A bruised heel is brutal. It is something you do not want to ever hear about anyone getting. It isn’t really even a bruise. It is a violent displacement of the critical “padding” under your heel that allows you to walk (or run, cut and sprint) without grinding your actual heel bone into the earth with every step. Some cannot walk for weeks following the injury occurring. Terrible. Mark Ingram had that going on as a rookie.

Now, the news has come out that Ingram will be getting his second offseason knee scope in three seasons. He will be ready for the preseason practices, but fantasy players will now be even more spooked. They don’t understand how much worse a bruised heel is than a simple scope procedure. I anticipate his current ADP of 77 (7th round) to drop as low as mid-eighth, possibly ninth round. At this point, put on your ski mask and make a steal.

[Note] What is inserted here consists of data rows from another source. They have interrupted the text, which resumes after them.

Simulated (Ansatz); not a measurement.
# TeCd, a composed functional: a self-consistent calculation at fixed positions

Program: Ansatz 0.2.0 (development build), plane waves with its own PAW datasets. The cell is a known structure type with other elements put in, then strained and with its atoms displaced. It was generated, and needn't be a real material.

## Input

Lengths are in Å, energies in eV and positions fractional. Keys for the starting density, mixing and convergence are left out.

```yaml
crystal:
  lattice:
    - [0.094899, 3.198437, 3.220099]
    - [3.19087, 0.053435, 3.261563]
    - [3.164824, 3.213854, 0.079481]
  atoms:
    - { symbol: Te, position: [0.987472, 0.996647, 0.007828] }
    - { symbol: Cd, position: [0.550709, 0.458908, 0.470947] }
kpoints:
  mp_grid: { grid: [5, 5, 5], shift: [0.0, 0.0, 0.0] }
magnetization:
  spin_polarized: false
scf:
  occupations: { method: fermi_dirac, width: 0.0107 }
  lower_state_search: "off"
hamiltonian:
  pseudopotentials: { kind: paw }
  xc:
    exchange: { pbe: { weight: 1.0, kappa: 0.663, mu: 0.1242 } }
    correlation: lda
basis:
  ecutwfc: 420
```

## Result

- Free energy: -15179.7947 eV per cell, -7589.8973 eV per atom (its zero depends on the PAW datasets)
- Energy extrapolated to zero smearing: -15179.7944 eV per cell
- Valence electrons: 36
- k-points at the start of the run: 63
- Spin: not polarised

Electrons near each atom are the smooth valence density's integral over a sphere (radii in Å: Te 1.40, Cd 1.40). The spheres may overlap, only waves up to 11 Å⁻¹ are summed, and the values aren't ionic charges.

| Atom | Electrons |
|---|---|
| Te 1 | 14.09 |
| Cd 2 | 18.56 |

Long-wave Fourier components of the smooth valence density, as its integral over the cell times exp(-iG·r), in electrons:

It’s the classic reverse overreaction. When Ingram came into the league as a Saint, fantasy owners overreacted. They generally thought the same way people are thinking about Trent Richardson this year regarding talent level. After all, the two Alabama backs are strikingly, eerily similar in size and style. So much so, that I asked Alabama defenders Courtney Upshaw and Dont’a Hightower at the NFL Combine to give thoughts on how they compared the two, given so many obvious similarities the two share as backs. My business partner, Byron Lambert, actually asked Richardson to compare himself to Ingram.

The NFL situations the two came into are different, though. People who drafted Ingram in 2011 fantasy drafts thought, “this is a dynamic, powerful back in a prolific scoring offense that will be given plenty of opportunities despite competition for snaps from guys like Pierre Thomas and Chris Ivory.” They didn’t factor in Darren Sproles as much as they should have realistically, and also dismissed that he was a rookie in a complex system with no time to learn it in the 2011 shortened offseason.

This resulted in Ingram being drafted in the 5th to 6th round of 2011 fantasy football drafts. An RB, who at this draft slotting, you need to have true confidence in as a solid flex starter, (and need to see potential in) for RB2 or even RB1 upside. Ingram fantasy owners did not get that last season, due to the fact that he missed 6 games and managed to put up a few initial stinkers to start the season, even when given consistent double-digit carry opportunities. He did score 5 touchdowns, and had a few very serviceable games.

Pierre Thomas only had double digit rushes once last season (when he received 10 carries.) That was in a game in which Ingram sat out. Ingram, when healthy, was consistently featured on first and second downs, most certainly given goal line opportunities, and most importantly, used almost exclusively in Saints garbage duty as they tried to run the clock to protect the lead.

Regardless of Sproles’ involvement in the screen game and in hurry-up packages, Ingram averaged 12.2 carries per game and managed to rack up a TD every other week. To me, this is impressive, as he was hardly ever able to practice on Wednesdays while nursing the lingering heel injury. Wednesdays are the most important day of practice during the week for rookie RBs, because that is when the first and second down game plan is installed. Remember that when checking injury reports this year.

Assuming Drew Brees will be back, I anticipate a much better showing out of Ingram this season and I am not overly concerned about the “risks” to his touches in Thomas and Ivory that didn’t even affect him much as a completely lost rookie back who was playing hurt. Any time you think you can get an eight touchdown, 900 yard 4th RB in the 9th round, you are committing robbery. If you get an 11 touchdown, 1100 yard back, well, you are committing, and getting away with murder.